State of the MySQL forks
It's been some time since I last wrote an overview of the state of the MySQL forks, but the last few weeks have been eventful enough that it is a good time to again see how the competing variants are positioned against each other.
I have written on this topic 1-2 times a year. Here are links to the previous overviews:
Map of MySQL forks and branches (2010)
The state of MySQL forks: co-operating without co-operating (2010)
Observations on Drizzle and PostgreSQL
Percona.tv: State of the MySQL ecosystem (2011)
State of the MySQL forks: via a particular example of authentication plugins
As is the case with this post, many of those previous ones coincide with some events or discussion at the time they were written, and the posts contain links to other bloggers commenting on whatever was current then.
MariaDB is now enough of a fork to use its own version numbering
MariaDB team explained in a blog post why the next release will be numbered 10.0. The summary of it all is that they have now diverged so much from MySQL, that you can no longer directly say whether the next release will be like MySQL 5.5, MySQL 5.6 or something else completely.
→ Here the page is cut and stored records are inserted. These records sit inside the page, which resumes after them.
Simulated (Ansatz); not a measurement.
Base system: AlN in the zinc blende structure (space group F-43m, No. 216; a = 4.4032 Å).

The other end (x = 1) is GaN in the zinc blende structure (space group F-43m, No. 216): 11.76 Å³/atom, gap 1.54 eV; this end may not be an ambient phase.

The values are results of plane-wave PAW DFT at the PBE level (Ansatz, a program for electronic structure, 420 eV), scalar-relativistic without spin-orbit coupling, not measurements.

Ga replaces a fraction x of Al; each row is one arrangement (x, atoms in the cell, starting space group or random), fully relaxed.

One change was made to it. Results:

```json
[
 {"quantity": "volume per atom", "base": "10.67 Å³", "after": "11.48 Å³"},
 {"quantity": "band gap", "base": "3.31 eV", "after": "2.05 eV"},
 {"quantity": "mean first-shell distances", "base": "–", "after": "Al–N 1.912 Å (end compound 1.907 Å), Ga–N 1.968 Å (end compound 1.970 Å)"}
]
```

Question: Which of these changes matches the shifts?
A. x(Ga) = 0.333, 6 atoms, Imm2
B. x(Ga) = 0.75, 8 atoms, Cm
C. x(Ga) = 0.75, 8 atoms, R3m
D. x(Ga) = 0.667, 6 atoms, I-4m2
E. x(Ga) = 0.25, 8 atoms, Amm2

We discussed something like this in the corridors of Percona Live UK 2011, and I predicted that MariaDB 5.5 will probably be the last MySQL release that MariaDB is able to merge from its parent. Already that effort took them well over a year. MySQL 5.6 will contain Oracle developed code for features that MariaDB already has, like sub-query optimization and better GIS support. Unless MariaDB developers want to toss out their own, already released code, this is another reason why they simply can't continue anymore to just wholesale merge MySQL as an upstream source.
So do I have an opinion on this? Of course I do...
Monty always said that MariaDB is not a fork, it is a branch. Well, now it is a fork. It is no longer a subset or superset of any specific MySQL version, it is different.
One of the marketing promises of MariaDB is to be fully backwards compatible. That is true for MySQL 5.1. It is now true for 5.5, but for a long time MariaDB did not actually contain MySQL 5.5 features at all. And finally, it won't be true for MySQL 5.6. It will be interesting to see in a few years how much these two forks continue to diverge.
MariaDB was from the beginning a bold effort. The MariaDB team knows they are capable of understanding all of the codebase and develop it further and they don't need any help from Oracle to do so. At the same time, they don't have the resources like Oracle does. Merging MySQL 5.5 took long enough. From 5.6 onwards we can bet that MySQL will have some features that MariaDB doesn't (yet) offer.
To me, the decision to "fork for real" seems a bit bold. There is no question the MariaDB developers can pull it off technically, and they are well funded to have the long term resources needed. But do they have the momentum needed? According to the 451 Group study, MariaDB is only now starting to compete with Percona for second place in the MySQL forks ecosystem in terms of adoption. When other former Sun projects have forked, be it LibreOffice, Jenkins or IllumOS, they have been able to move a significant majority of the developer mindshare with the fork and most crucially, have had the support from Linux distributions with them. MariaDB does not yet have this. Instead, most people continue to use stock MySQL, in particular as it is shipped with their favorite Linux distribution.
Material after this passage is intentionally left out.